Purely unregulated monopolies, in which a single seller of a unique product can set any price it wishes in an industry, are rare. Regulated monopolies are familiar to most consumers because they encounter them in daily life: gas, water, electric and telephone companies. However, unregulated monopolies are not as common as they are likely to be curbed or banned. They produce less and charge more, resulting in overall reduction of social benefit.
Monopolies, whether regulated or unregulated, can generate profits and losses. To calculate the amount of profit for an unregulated monopolist as a theoretical exercise and basis of comparison to a regulated monopolist, observe these steps.
Find the production level where the monopolist's Marginal Revenue equals Marginal Cost
An unregulated monopolist, like any other business, wants to find the best price/output combination that will maximize its profits. To do this, it will extend production such that marginal revenue, or the extra revenue from the sale of one additional unit, equals marginal cost, or the extra cost of one additional sale.

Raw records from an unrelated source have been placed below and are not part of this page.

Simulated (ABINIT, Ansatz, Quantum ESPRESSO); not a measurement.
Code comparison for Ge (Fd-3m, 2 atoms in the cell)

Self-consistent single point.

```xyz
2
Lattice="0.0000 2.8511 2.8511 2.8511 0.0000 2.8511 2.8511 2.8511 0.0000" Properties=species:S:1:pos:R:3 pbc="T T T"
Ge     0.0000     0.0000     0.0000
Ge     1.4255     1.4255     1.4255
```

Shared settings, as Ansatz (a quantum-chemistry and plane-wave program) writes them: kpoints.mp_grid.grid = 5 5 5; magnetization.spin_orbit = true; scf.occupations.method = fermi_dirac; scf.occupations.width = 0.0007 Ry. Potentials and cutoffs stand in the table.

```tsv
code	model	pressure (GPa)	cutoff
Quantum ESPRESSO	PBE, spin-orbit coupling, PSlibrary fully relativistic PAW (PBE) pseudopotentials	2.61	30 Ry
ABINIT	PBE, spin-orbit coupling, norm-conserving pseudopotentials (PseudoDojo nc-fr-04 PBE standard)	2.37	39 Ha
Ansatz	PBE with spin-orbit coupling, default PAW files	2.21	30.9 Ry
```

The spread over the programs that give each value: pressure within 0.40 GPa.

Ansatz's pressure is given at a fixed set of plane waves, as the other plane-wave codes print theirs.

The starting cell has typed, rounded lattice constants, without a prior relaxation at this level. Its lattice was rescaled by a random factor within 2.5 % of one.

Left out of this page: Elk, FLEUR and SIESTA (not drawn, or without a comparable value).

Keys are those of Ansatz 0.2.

A marginal revenue curve is a straight line that originates from the same point on the vertical axis as the (straight line) demand curve, except with double the slope.
Find the point of intersection of the marginal revenue curve and the marginal cost curve. This is the point where MR=MC. This point designates the profit-maximizing output level of the monopolist's good.
Determine the price on the market demand curve that corresponds with that profit-maximizing production level
Now that you have the intersection point of MR and MC and profit-maximizing production level as determined above, find the corresponding point on the demand curve that matches that level of output. This point will indicate the price at which the unregulated monopolist maximizes profits.
The demand curve shows the relationship between the price of the monopolist's good and the amount demanded. The corresponding point on this curve will be the price and output that the unregulated monopolist will be making a positive or above-normal profit.
The area under the demand curve -- limited by the profit-making price and the profit-making output and bounded by the average cost curve -- will be the amount of profit for the unregulated monopolist.
Because of barriers to entry in the marketplace and, therefore, the absence of competition, an unregulated monopolist's above-normal profits could continue into the future.
Account for monopoly markup on marginal cost
An unregulated monopolist, unlike a competitive firm, will charge more than marginal cost for the good or service. Depending on how elastic or inelastic demand is -- or how sensitive or insensitive demand is to price -- the unregulated monopolist will increase its markup accordingly.
To calculate the amount of profit for the unregulated monopolist, factor in the elasticity of demand. Elasticity affects the size of the markup, which in turn affects profits.
Profit would decrease in response to a relatively flatter elastic demand curve. While a steeper inelastic demand curve would result in a larger markup.
- Regulation changes the profit profile for a monopolist by forcing the monopolist to become more efficient; in doing so, however, the monopolist incurs greater costs. Subsidies and price discrimination, or the selective offering of lower prices to certain customers while charging other customers higher prices, could offset some of a monopolist's profit loss caused by regulation.